Citation : 2016 Latest Caselaw 4016 Del
Judgement Date : 26 May, 2016

Delhi High Court
Assistant Provident Fund ... vs Vijaya Bank And Ors on 26 May, 2016
           *IN THE HIGH COURT OF DELHI AT NEW DELHI

%                                            Date of decision: 26th May, 2016

+              W.P.(C) No.4970/2016 & CM No.20687/2016 (for stay).

    ASSISTANT PROVIDENT FUND COMMISSIONER. Petitioner
                      Through: Mr. Pankaj Garg, Mr. Milind Garg
                                  and Mr. A.S.M. Tripathi, Advs.
                              versus
    VIJAYA BANK AND ORS                               ..... Respondents

Through: Mr. Vaibhav Dang, Adv. for R-1 with Mr. Surender Singh, Law Officer.

CORAM:-

HON'BLE MR. JUSTICE RAJIV SAHAI ENDLAW CM No.20686/2016 (for exemption).

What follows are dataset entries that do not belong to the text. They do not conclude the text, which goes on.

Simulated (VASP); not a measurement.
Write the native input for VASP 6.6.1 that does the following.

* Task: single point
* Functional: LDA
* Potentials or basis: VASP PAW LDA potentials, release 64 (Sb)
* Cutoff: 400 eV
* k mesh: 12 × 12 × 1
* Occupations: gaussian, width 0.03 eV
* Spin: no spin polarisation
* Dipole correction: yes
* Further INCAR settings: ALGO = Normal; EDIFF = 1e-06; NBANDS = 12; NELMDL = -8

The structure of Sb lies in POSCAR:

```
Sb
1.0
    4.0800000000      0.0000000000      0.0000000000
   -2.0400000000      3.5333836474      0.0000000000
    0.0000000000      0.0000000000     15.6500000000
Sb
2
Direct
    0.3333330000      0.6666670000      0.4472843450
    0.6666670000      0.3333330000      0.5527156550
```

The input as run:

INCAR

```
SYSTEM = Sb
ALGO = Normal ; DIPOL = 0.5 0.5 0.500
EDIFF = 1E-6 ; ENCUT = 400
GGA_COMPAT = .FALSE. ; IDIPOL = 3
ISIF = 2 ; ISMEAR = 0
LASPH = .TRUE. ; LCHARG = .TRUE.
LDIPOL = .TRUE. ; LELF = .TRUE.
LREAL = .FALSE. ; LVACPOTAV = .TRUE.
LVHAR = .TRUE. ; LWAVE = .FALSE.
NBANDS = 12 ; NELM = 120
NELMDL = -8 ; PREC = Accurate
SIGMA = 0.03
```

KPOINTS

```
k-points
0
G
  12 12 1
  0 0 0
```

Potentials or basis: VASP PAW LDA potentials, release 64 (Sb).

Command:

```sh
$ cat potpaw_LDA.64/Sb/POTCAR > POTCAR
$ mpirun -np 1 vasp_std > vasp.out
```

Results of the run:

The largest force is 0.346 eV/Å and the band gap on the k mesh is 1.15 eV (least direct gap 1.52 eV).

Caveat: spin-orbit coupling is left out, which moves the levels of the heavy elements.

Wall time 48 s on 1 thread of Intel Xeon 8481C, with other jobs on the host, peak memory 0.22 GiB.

1. Allowed, subject to just exceptions.

2. The application stands disposed of.

W.P.(C) No.4970/2016 & CM No.20687/2016 (for stay).

3. The petition impugns the E-Auction Sale Notice dated 20th April, 2016 of the respondent no.1 Vijaya Bank (Bank), in pursuance to the provisions of the Securitization and Reconstruction of Financial Assets and Enforcement of Security Interest (SARFAESI) Act, 2002, of the two properties at Noida of the respondent no.3 M/s. G.K. Products Pvt. Ltd. and respondent no.4 M/s. Well Computer Exim Pvt. Ltd. (Companies) who had stood as guarantors for the financial assistance granted by the respondent no.1 Bank to the respondent no.2 Creative Home Fashions Pvt. Ltd. (Company). The respondents no.5 to 9 are stated to be Directors in each of the respondents no.2 to 4 Companies.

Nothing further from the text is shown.